The undisputed material in the record establishes that the authority has given adequate and careful consideration to inclusion of the § 10 (a) factors in its rate setting methodology. The report prepared in compliance with § 8 (e) evaluated alternative rate setting methodologies that might more closely approximate a community’s actual use of the authority’s sewer and wastewater treatment facilities. Like the population and population equivalent methodology, the proposed alternatives also would have failed to reflect and to distribute appropriately costs associated with unnecessary infiltration and inflow. The authority made the reasonable decision to *470defer any significant alteration in its method of setting rates until, with the installation of meters, it could shift to a rate setting methodology based on a relatively close approximation of a community’s actual use of the system and, therefore, capable of offering appropriate incentives for local improvements in efficiency.

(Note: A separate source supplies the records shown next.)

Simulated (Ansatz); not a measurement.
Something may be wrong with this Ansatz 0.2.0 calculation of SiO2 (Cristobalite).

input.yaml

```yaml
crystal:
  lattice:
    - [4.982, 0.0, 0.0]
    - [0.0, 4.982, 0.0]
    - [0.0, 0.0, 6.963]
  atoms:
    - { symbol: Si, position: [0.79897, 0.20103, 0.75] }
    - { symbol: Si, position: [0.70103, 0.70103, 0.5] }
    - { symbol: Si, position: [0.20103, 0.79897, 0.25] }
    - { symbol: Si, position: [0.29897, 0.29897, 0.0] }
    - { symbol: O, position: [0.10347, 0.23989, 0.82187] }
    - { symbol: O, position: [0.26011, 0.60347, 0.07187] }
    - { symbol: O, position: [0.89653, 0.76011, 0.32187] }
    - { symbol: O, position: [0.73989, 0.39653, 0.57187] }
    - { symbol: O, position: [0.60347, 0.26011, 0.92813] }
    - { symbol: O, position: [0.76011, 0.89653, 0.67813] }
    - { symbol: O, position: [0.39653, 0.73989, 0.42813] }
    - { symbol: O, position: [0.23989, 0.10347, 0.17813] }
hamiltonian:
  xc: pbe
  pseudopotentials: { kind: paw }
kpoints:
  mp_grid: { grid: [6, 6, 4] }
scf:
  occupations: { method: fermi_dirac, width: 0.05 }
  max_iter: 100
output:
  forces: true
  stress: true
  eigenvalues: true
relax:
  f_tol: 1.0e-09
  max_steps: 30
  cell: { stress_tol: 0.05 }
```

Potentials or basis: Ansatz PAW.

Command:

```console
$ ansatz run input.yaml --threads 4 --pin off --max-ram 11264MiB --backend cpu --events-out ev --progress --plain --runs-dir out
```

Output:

The authority’s use of the population and population-equivalent methodology pending the shift to a system based on metered sewerage flow therefore was in compliance with its legislative mandate. See Greenleaf Fin. Co. v. Small Loans Regulatory Bd., supra. Because the authority is required to recoup most of its operating costs from charges to its member communities, any reduction in its charges to one community inevitably will result in an increase in charges to another. It was the authority’s position, not contested on this record, that a temporary, interim alteration of the rate setting method would have unfairly burdened some communities. It was reasonable (and proper) for the authority to defer altering its rate setting methodology until it could implement a more equitable method which utilized data closely approximating actual system usage.9
2. The plaintiffs also contend that the judge abused his discretion by granting summary judgment in full to the authority on the plaintiffs’ motions for partial summary judgment. The plaintiffs do not dispute that judgment could enter for the defendant on the issues raised in the plaintiffs’ motions. See Mass. R. Civ. P. 56 (c) (“Summary judgment, when appropriate, may be rendered against the moving party”). They claim, however, that when their motions addressed only issues of liability, the judge could not enter full summary judgment, encompassing questions related to remedy, without providing them notice and an opportunity to be heard. In support of their position, they rely on Gamache v. Mayor of N. Adams, 17 Mass. App. Ct. 291, 295 (1983), in which the *471Appeals Court stated that a judge has “the power, sua sponte, to enter full summary judgment [on a motion for partial summary judgment], provided the parties had sufficient notice of his intention to do so, opportunity to submit affidavits, and a right to be heard on the matter.” Here, the plaintiffs contend, they were denied notice and the right to be heard before full judgment entered on their claims.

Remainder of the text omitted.